A GPU-Accelerated Binary Vector Index
Published 2024-6-12
This is a vector index I built that supports insertion and k-nearest neighbors (k-NN) querying, optimized for GPUs. It operates entirely in CUDA and can process queries on half a billion vectors in under 200 milliseconds. The codebase is structured as a standalone library with an HTTP API for remote access. It’s intended for high-performance search tasks—think similarity search, AI model retrieval, or reinforcement learning replay buffers. The codebase is located at https://github.com/rodlaf/BinaryGPUIndex.
How It Works
At its core, this is a GPU-native data structure for storing and retrieving vectors efficiently. The current implementation supports 64-bit binary vectors and uses Hamming distance for similarity, but it can be extended to support floating-point vectors with cosine similarity.
Insertion
Vectors are inserted in batches, each tagged with a UUID. The insertion process updates both the GPU memory and an on-disk index, allowing for persistence across restarts. The system pre-allocates memory to avoid frequent reallocation overhead.
Querying
The k-NN search is implemented with a custom radix selection algorithm that avoids full sorting. Instead of sorting all distances, it efficiently selects only the k-smallest elements, cutting down unnecessary computation.
API Design
I exposed the index as a simple HTTP server using Crow (a lightweight C++ web framework). The server has two endpoints:
POST /insert
: Inserts a batch of vectors.POST /query
: Returns the k-nearest neighbors to a given vector.

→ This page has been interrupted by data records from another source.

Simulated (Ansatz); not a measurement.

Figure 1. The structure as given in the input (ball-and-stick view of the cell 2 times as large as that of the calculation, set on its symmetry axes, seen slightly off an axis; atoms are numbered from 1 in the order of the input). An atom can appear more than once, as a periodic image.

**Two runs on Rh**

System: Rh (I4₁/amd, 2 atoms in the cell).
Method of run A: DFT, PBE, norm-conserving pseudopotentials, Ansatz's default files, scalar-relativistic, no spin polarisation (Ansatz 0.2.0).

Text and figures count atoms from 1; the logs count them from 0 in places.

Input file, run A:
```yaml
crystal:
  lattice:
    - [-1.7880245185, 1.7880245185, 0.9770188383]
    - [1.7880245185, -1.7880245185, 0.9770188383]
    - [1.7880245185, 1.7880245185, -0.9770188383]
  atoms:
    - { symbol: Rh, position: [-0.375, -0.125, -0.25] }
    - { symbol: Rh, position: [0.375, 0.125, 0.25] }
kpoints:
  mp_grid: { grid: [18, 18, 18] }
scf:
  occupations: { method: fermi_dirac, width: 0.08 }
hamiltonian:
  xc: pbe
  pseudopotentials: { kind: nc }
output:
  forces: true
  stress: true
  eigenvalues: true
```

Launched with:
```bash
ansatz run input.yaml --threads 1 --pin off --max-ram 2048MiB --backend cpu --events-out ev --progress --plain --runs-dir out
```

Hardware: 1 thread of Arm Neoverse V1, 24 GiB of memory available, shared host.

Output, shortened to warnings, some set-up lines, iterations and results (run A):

The payloads are JSON-encoded, making the system easy to integrate into any workflow.
Example Insert Request
{
"vectors": [
{"id": "4d1027ec-80b7-4df3-b950-ae824fadbd61", "values": "100000101111...011011"},
{"id": "e78241cc-5bc6-4532-8b7c-76809c2704bd", "values": "110010110000...110010"}
]
}
Example Query Request
{
"topK": 1000,
"vector": "110011111110...0100"
}
Response:
{
"matches": [
{"id": "8ea44221-707e-4b26-815a-90bb60339401", "distance": 0.12598, "values": "110011111110...0100"},
{"id": "770d9f87-7a81-484d-95f9-5ca3321a6028", "distance": 0.12598, "values": "110011010110...0100"}
]
}
Performance Benchmarks
I tested the system on an NVIDIA A10G GPU with 500 million vectors. Here’s what I found:
Operation | Time (ms) |
---|---|
Open index (500M vectors) | 195,572 |
Query (k=1000) | 193 |
Insert (batch of 1000) | 114 |
The index loads in ~3 minutes, but once it’s in memory, query times stay under 200ms for large k.
Future Work
- Better insert handling: Right now, inserting duplicate IDs just appends them again. A proper upsert mechanism would help.
- Support for larger vector types: Floating point vectors are doable but require a different distance metric.
- Distributed indexing: Scaling across multiple GPUs would enable even larger datasets.
Conclusion
This project was an experiment in building high-speed, GPU-accelerated retrieval systems. It runs fast, scales well, and integrates cleanly via an API. The next step is deciding whether to optimize further or generalize it for other vector types.